Hands-on Workshop: ZooKeeper to KRaft Without the Hassle | Secure Your Spot

Unlocking Data Insights with Confluent Tableflow: Querying Apache Iceberg™️ Tables with Jupyter Notebooks

Written By

What if you could analyze real-time and historical data with just a few clicks and minimal code? Whether you're a data scientist, engineer, or analyst working in Python, you don't need to be an Apache Kafka® expert to unlock the power of streaming analytics. In this blog, we'll walk you through integrating Confluent Tableflow with Trino, which will enable you to query and visualize Apache Iceberg tables effortlessly in Jupyter Notebooks. By the end, you'll see how easy it is to work with streaming data using familiar SQL queries—no complex setup required.

What Is Tableflow?

In the modern data landscape, businesses struggle to bridge the gap between real-time event streaming and analytical workloads. Confluent Tableflow provides a powerful solution by enabling the seamless integration of streaming and batch data, using Apache Iceberg tables. With Tableflow, organizations can persist and structure streaming data into Iceberg tables stored in cloud object storage, ensuring efficient, scalable, and cost-effective analytics. This allows users to perform complex queries on streaming data without requiring extensive ETL processes.

Now generally available, Tableflow is designed to unify real-time and historical analytics, enabling data teams to leverage the best of both worlds. Companies can retain high-fidelity event streams while also benefiting from the efficiency of structured analytical queries, making it easier to derive insights from their Confluent Cloud data.

Tableflow supports integration with various query engines and data catalogs, such as Trino, Apache Spark™️, DuckDB and Amazon SageMaker Lakehouse. This allows users to seamlessly connect their Apache Iceberg™️ tables with SQL-based engines and machine learning platforms, ensuring broad compatibility for different analytical needs. A great example of this is how Amazon SageMaker Lakehouse leverages Tableflow to enable machine learning and advanced analytics on streaming data. For more details, see this blog.

Expanding Data Analytics With Trino

Trino is an open-source, distributed, SQL query engine designed for interactive and large-scale data analysis. It enables users to query data from multiple sources, including object storage, relational databases, and data lakes, using a single SQL interface. Trino supports ANSI SQL and is optimized for performance, making it a preferred choice for querying Iceberg tables stored in Confluent Tableflow.

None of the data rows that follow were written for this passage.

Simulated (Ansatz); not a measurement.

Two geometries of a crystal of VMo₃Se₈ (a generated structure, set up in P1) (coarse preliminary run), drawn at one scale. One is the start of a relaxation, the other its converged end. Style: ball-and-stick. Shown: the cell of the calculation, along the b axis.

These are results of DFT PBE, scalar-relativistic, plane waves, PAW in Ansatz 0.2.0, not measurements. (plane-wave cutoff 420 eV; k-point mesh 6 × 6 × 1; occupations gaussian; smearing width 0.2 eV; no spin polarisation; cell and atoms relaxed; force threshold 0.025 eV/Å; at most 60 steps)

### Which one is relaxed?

With Trino, users can execute fast SQL queries over data stored in cloud environments, removing the need for time-consuming data migrations. Its ability to handle federated queries allows for seamless integration with Confluent Tableflow, making it easier to extract meaningful insights from real-time and historical data.

Taking Tableflow Further: A Hands-On Approach

We have documentation on integrating Tableflow with Trino, which showcases how to query Apache Iceberg tables using SQL. While the docs demonstrate how to connect Trino with Tableflow, they primarily focus on SQL-based queries via the command line interface.

This blog takes the next step by providing a more hands-on, visual approach using Jupyter Notebooks. In conjunction with Python’s Pandas library, it shows you how to query Iceberg tables directly from Jupyter, enabling you to explore and visualize your data interactively. This approach simplifies the workflow for data scientists, engineers, and analysts who prefer a Python-native environment for their analytics needs.

We are about to bring data analytics to life with an intuitive, easy-code-driven approach!

Getting Started: Step-By-Step Setup

To complete these steps, you’ll need access to Confluent Cloud. If you don’t have the required permissions, ask your Confluent Cloud administrator for assistance. The credentials required are the API key and secret, Confluent Cloud organizational ID, environment ID, cluster ID, topic names, and region. Once you have these, you’ll have everything needed to set up Trino and run your SQL queries.

Confluent Cloud Account

If you’re new to Confluent Cloud, the first step is to sign into your account. If you don’t have an account yet, you can sign up for a free trial here. New users receive $400 in credits to use within the first 30 days.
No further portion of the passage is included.